Question

In $x+y+1=0$ and $x+2y+1=0$ are angle bisector of lines ${{L}_{1}}$ and ${{L}_{2}}$ and point $\left( 0,0 \right)$ lies on ${{L}_{1}}$ , then acute angle bisector of ${{L}_{1}}$ and ${{L}_{2}}$ is,
(a) $x+y-1=0$
(b) $x+y+1=0$
(c) $x+2y+1=0$
(d) Data insufficient

Answer 1

Hint: First find the points A, B, C by intersection of sides given in the question. So given an internal angular bisector, the bisector bisects the angle into 2 equal halves hence, it divides the side opposite into 2 parts with ratio of corresponding sides. Equation of angular bisector of two equation of line $ax+by+c=0,dx+ey+f=0$ is given by
$\dfrac{ax+by+c}{\sqrt{{{a}^{2}}+{{b}^{2}}}}=\pm \dfrac{dx+ey+f}{\sqrt{{{d}^{2}}+{{e}^{2}}}}$
These 2 lines become the equations of bisectors.

Complete step-by-step answer:
If two lines from an angle then they have 2 angles bisectors because between 2 lines there are 2 angles possible which are acute and obtuse. So, the 2 lines bisecting these 2 angles between lines $ax+by+c=0,dx+ey+f=0$ are given by
$\dfrac{ax+by+c}{\sqrt{{{a}^{2}}+{{b}^{2}}}}=\pm \dfrac{dx+ey+f}{\sqrt{{{d}^{2}}+{{e}^{2}}}}$
So, the symbol plus or minus denotes 2 equations of bisectors. Out of both any of them may be acute and may be obtuse if one is acute the other is obtuse and vice versa.
The both given bisectors are \[x+y+1=0\] , $x+2y+1=0$ , we need to find out the acute angle bisector from these both.

In the figure we are representing 2 lines and perpendiculars from A. The reason we plotted perpendiculars will be understood in the following solution.

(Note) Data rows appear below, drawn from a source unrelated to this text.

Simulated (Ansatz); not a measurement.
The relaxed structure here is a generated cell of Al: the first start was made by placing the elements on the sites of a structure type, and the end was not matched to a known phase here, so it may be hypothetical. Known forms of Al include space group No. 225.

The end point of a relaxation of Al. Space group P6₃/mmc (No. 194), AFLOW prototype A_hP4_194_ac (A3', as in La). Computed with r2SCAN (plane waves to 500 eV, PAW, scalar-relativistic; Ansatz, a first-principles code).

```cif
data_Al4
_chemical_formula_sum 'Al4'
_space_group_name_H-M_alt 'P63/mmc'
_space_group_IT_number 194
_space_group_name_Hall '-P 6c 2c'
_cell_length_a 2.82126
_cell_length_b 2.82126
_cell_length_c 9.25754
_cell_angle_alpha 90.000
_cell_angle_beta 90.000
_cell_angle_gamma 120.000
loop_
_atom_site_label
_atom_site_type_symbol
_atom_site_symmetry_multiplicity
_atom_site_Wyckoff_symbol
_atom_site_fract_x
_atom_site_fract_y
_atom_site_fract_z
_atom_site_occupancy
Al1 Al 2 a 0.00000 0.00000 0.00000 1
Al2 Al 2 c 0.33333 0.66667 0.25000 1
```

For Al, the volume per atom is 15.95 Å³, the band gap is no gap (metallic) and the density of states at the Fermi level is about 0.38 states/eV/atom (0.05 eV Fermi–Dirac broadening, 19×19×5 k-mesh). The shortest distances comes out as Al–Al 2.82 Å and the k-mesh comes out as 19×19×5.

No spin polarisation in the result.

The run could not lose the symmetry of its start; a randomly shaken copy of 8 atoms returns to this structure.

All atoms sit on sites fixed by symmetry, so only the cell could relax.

As given \[\left( 0,0 \right)\] lies on \[{{L}_{1}}\] . we will find the perpendicular distance of \[\left( 0,0 \right)\] to both the lines.
Perpendicular distance of a line \[ax+by+c=0\] from \[\left( h,k \right)\] :
Let the distance be represented by d (for temporary)
\[d=\left| \dfrac{ah+bk+c}{\sqrt{{{a}^{2}}+{{b}^{2}}}} \right|\]
Perpendicular distance of the line \[x+y+1=0\] from \[\left( 0,0 \right)\] .
Let the distance be represented by a.
\[a=\left| \dfrac{0+0+1}{\sqrt{{{1}^{2}}+{{1}^{2}}}} \right|=\dfrac{1}{\sqrt{2}}\]
By simplifying we get the value of a to be $\dfrac{1}{\sqrt{2}}$. Perpendicular distance of the line $x+2y+1=0$ from \[\left( 0,0 \right)\] .
Let the distance be represented by b.
$b=\left| \dfrac{0+0+1}{\sqrt{{{1}^{2}}+{{2}^{2}}}} \right|=\dfrac{1}{\sqrt{5}}$
By simplifying we get b to be $\dfrac{1}{\sqrt{5}}$ .
We have $a$$<$$b$ . So, the sin of angle made will be greater in case of a. So, it will be obtuse. The line $x+2y+1=0$ will be acute. Option (c) is correct.


Note:Be careful while relating the distance to angle. Here, it is opposite/hypotenuse. Since the value of sine of angle is directly proportional to distance. Use the above relation properly as the sine of angle we get will be perpendicular from A / hypotenuse. As hypotenuse is the same we can relate directly to the perpendicular distance.